Los Angeles has long had the worst air quality in the nation, and one major cause of that in recent decades has been the twin ports of Los Angeles and Long Beach. When the latest battle to improve the air at the ports reached the Supreme Court in mid-April, the Obama administration showed up with an amicus brief... on the side of dirty air.
Here's how: The Obama administration backed a strict interpretation of federal law, preventing the Port of Los Angeles from enforcing rules on trucking companies as part of its “Clean Trucks Program.”
It's the very same Clean Trucks Program that candidate Obama praised in a letter to three California mayors of port cities when he was running for president in November 2007.
"I write to express my support for the efforts you are making to ensure that our ports are environmentally sound, secure, and supporting middle-class living standards for those working there," his letter to the mayors of Los Angeles, Long Beach and Oakland began. "In particular, the Clean Trucks Program recognizes trade, labor, and the environment are not separate, but linked issues. The program sets tough standards to clean up truck diesel emissions and provides generous subsidies for vehicle purchase and retrofit. And it also recognizes that responsibility for investing in higher standards is best borne by firms rather than the individual truck drivers fighting to make a living with little leverage to negotiate for better pay."

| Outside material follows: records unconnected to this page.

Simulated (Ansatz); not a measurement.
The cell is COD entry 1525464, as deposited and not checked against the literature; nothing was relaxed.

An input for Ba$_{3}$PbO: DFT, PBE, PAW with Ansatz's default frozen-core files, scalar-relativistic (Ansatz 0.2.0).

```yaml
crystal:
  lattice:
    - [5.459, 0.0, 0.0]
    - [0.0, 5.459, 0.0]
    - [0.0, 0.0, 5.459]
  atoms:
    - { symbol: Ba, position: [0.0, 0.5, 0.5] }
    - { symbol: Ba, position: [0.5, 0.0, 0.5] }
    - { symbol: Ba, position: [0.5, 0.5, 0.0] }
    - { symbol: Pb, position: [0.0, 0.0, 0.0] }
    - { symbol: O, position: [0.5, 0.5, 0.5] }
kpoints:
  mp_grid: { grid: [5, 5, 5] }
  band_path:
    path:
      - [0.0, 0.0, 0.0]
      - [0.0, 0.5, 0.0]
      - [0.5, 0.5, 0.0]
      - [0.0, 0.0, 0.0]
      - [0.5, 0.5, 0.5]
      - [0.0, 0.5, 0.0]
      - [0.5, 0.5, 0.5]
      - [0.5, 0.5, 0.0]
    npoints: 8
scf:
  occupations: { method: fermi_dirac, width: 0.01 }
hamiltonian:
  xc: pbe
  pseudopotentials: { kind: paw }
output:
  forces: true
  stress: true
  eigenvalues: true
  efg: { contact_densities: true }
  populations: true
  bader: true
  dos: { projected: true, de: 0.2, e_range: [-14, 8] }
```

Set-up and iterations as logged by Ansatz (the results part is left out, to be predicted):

Running as a candidate, Obama was pitching a strong appeal to labor and environmental activists, whose work had been instrumental in shaping the Clean Trucks Program. But now he's taking a conventional big-business view favoring strictly uniform national laws—even though there's strong precedent for certain kinds of exceptions. The port argues that it's operating as a “market participant,” not a legislative body, and this allows it to act like a private business would, setting rules for people it does business with, which is qualitatively different than passing laws that apply to the general public. Airports routinely regulate taxis and limousines using a similar concession model and their representative organization, Airports Council International North America, has filed an amicus brief in support of the port.
“If our name was Walmart, you wouldn’t even be having this lawsuit. We’re operating like a private company,” said David S. Freeman, former president of the port's governing board.
Administration supporters might argue that the provisions involved would only have a minor impact on air quality. The employee mandate, requiring that trucking companies treat truckers as employees, rather than independent contractors, was already struck down by an appeals court panel. But if Obama really believed what he wrote in that 2007 letter, the earlier setback should have only increased his efforts on other fronts, such as direct labor law enforcement, which has not happened.
The employee mandate was the most prominent concern of Obama's one-page letter. He made the case for it over the course of two full paragraphs, in which he wrote, "Many of these truckers may be legally misclassified. Worker misclassification is an issue I have worked on at the federal level to remedy because it hurts workers and costs the taxpayer billions in uncollected taxes.... According to a recent survey of truckers at the ports, five out of six drivers only work for one trucking company at a time and nearly nine in ten own only one truck. They are dependent on the trucking companies for work."
Over the next three years, the argument Obama made in his letter was strengthened substantially on two fronts: First, within a few months of Obama's letter, two independent economic studies were released, both concluding that the employee mandate had a crucial role to play in ensuring the long-term success of the Clean Trucks Program, just as Obama argued in his letter. Second, in December 2010, a much more comprehensive study of port trucking across the country was released, which conclusively removed any uncertainty over port trucker misclassification.